Monthly Archives: November 2009

Obama lost, Obama found. John Heilemann, New York. “You’d have to be stone deaf not to hear the air hissing out of the Obama balloon.” But perhaps it’s not too late… A superb piece.

The Top 100 Global Thinkers. Foreign Policy. Infantile, but entertaining. Keep those lists coming. We need more lists.

Populism, politics, and the power of Sarah Palin. Sam Tanenhaus, The New Yorker.

Journalism and democracy. Nicholas Lemann, Chronicle of Higher Education. (Thanks A&L.)

In my previous post on Climategate I blithely said that nothing in the climate science email dump surprised me much. Having waded more deeply over the weekend I take that back.

The closed-mindedness of these supposed men of science, their willingness to go to any lengths to defend a preconceived message, is surprising even to me. The stink of intellectual corruption is overpowering. And, as Christopher Booker argues, this scandal is not at the margins of the politicised IPCC process. It is not tangential to the policy prescriptions emanating from what David Henderson called the environmental policy milieu [subscription required]. It goes to the core of that process.

One theme, in addition to those already mentioned about the suppression of dissent, the suppression of data and methods, and the suppression of the unvarnished truth, comes through especially strongly: plain statistical incompetence. This is something that Henderson’s study raised, and it was also emphasised in the Wegman report on the Hockey Stick, and in other independent studies of the Hockey Stick controversy. Of course it is also an ongoing issue in Steve McIntyre’s campaign to get hold of data and methods. Nonetheless I had given it insufficient weight. Climate scientists lean very heavily on statistical methods, but they are not necessarily statisticians. Some of the correspondents in these emails appear to be out of their depth. This would explain their anxiety about having statisticians, rather than their climate-science buddies, crawl over their work.

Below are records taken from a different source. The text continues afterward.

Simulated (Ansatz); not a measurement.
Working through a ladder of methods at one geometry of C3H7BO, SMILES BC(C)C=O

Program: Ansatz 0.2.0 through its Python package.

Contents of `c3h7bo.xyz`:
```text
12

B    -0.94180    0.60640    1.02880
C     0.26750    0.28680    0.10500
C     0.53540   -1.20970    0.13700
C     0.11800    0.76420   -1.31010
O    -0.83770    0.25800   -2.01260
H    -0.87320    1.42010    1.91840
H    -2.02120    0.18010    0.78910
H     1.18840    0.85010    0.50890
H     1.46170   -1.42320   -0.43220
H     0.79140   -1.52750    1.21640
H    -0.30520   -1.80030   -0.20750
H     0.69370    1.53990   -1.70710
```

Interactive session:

I’m also surprised by the IPCC’s response. Amid the self-justification, I had hoped for a word of apology, or even of censure. (George Monbiot called for Phil Jones to resign, for crying out loud.) At any rate I had expected no more than ordinary evasion. The declaration from Rajendra Pachauri that the emails confirm all is as it should be is stunning. Science at its best. Science as it should be. Good lord. This is pure George Orwell. And these guys call the other side “deniers”.

While I’m listing surprises, let me note how disappointed I was by The Economist’s coverage of all this. “Leaked emails do not show climate scientists at their best,” it observes. No indeed. I should say I worked at the magazine for years, admire it as much as ever, and rely on the science coverage especially. But I was baffled by its reaction to the scandal. “Little wonder that the scientists are looking tribal and jumpy, and that sceptics have leapt so eagerly on such tiny scraps as proof of a conspiracy,” its report concludes. Tiny scraps?  I detest anti-scientific thinking as much as The Economist does. I admire expertise, and scientific expertise especially; like any intelligent citizen I am willing to defer to it. But that puts a great obligation on science. The people whose instinct is to respect and admire science should be the ones most disturbed by these revelations. The scientists have let them down, and made the anti-science crowd look wise. That is outrageous.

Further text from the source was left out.